A Beginner’s Guide to Simple Linear Regression
Imagine this scenario: You have been tasked by your team to identify key insights related to company sales. You have been creating plots to try to visualize some type of relationship between the individual variables and sales. Wouldn’t it be nice to be able to quantify the relationship to your team?
Enter Linear Regression.
Linear regression is a statistical model that uses an independent variable (X) to predict a dependent variable value (Y). Simple Linear Regression is using 1 X variable in order to explain the Y variable.
Important Notes (Before We Start):
- Both the X and the Y column have to be continuous numeric variables.
- Ensure there are no null values in the columns or the model will not work
For illustration of the concepts, we will be using a sample Lemonade Sales dataset found from Kaggle (Credit to irfan5826801): https://www.kaggle.com/irfansth/lemonade
- To begin, import the following libraries
import pandas as pd
import matplotlib.pyplot as plt
import numpy as np
import seaborn as sns
from sklearn.linear_model import LinearRegression
from sklearn import metrics
2. Read in dataset as a Pandas Dataframe
# Read CSV from specified location
lemonade = pd.read_csv('./Lemonade.csv')# Returns top 5 rows of dataset
lemonade.head()
3. Create a Visual to see if Linear Regression will be a good model
# Sets size of scatterplot to be 8 x 5 (Width x Height)
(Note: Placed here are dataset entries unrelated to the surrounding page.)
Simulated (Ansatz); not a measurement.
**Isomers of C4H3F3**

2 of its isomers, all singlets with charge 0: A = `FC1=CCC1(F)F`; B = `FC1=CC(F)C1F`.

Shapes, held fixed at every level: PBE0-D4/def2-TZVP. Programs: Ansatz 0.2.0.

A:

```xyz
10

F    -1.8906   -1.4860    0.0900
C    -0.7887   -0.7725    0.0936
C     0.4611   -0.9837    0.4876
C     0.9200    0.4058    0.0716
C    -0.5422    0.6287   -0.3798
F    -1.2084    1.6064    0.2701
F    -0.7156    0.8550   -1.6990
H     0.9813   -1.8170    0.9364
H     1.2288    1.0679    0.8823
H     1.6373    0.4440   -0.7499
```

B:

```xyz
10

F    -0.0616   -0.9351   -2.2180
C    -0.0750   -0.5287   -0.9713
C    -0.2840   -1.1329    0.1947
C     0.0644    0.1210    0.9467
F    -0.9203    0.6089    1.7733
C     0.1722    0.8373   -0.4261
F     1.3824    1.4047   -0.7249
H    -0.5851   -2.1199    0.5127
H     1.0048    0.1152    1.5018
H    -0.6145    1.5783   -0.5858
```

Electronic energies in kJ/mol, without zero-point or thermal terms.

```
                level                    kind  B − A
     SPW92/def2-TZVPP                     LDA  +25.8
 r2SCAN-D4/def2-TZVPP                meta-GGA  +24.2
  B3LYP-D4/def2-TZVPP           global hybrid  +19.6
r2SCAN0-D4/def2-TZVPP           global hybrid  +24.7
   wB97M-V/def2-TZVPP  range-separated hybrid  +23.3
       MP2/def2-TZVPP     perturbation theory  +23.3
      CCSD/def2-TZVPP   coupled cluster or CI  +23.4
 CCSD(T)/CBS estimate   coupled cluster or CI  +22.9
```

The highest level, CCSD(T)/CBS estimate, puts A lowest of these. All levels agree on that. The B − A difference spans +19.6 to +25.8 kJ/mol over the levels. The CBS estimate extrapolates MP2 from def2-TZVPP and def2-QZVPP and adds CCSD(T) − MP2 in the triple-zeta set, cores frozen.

plt.figure(figsize = (8, 5))# Creates Scatterplot and Regression Line using Seaborn
sns.regplot(x = 'Temperature', y = 'Sales', data = lemonade, ci=None,
scatter_kws = {'s': 3},
line_kws = {'color': 'orange'})# Creates Line of Mean Sales
plt.axhline(lemonade['Sales'].mean(), color = 'grey')# Creates Labels and Title for Regression Plot
plt.xlabel('Temperature')
plt.ylabel('Sales')
plt.title('Mean in grey, OLS regression in orange');
This is the result:
The regression line seems to capture the relationship between temperature and sales pretty well! Much better than if we only relied on looking at average sales!
Let’s continue with fitting the model:
4. Assemble the X and Y variables
X = lemonade[['Temperature']]
Y = lemonade['Sales']
5. Instantiate the Linear Regression Model from the sklearn package and fit against X & Y
lr = LinearRegression()
lr.fit(X,Y)
6. Now that the model is fit — lets take a look at the model coefficient (slope) and y-intercept
print(lr.coef_, lr.coefficient)
Interpretation of Slope — For a 1 degree increase in temperature, there is a 0.42 unit increase in sales.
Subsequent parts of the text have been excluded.